Friday, October 3, 2008

Floorfiller: Cabaret Voltaire, 'Sensoria'


Born out of the proto-electronica scene of seventies Sheffield, Cabaret Voltaire were essentially a punk band who ditched the guitars and replaced them with rudimentary synthesisers creating a delightful variety of experimental electronic music, losing none of the aggression through the cold technology. Nowadays it’s easy to look back and hail the groups of this era as prescient visionaries shaping the techno landscape of the following decade but this is essentially industrial music, primeval and raw.

It wasn’t until micro-phonies in 1984 that they went all commercial on us and started turning all that punk energy into something to demolish your dancefloor, even getting some airtime on MTV in the process.

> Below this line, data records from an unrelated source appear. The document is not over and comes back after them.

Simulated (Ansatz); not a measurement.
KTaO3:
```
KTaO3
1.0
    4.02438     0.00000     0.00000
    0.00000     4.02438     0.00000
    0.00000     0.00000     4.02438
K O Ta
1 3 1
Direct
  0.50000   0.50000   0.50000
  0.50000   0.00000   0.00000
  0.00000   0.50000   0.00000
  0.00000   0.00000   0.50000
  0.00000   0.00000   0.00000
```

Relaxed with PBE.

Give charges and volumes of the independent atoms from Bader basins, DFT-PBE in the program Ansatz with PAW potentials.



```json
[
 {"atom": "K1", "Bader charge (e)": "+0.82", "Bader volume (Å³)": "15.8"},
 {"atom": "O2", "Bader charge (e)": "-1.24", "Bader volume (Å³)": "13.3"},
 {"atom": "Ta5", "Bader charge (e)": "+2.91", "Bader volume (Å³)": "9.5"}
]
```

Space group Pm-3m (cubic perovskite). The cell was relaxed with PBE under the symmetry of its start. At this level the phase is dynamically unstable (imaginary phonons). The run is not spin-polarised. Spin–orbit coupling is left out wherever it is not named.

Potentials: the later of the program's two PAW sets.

The original 'Sensoria' had meat put on its bones with a retooled 12-inch mix in 2001, something to really get excited by. It starts with a series of thudding beats, you know that familiar eighties ‘massive drum in a warehouse’ sound like the reverb’s been pushed into the stratosphere. The addition of a wickedly primitive bassline envelopes the sonic environment livening up proceedings nicely, the stuttering attack comes across as an experience not unlike being beaten repeatedly by a mallet. Acidic electronic licks, the catchy sample and upfront vocals build the track into a colossal exercise in rhythm.

Not so much something to rock the foundations as uproot them and steamroll anything foolish enough to cross the path.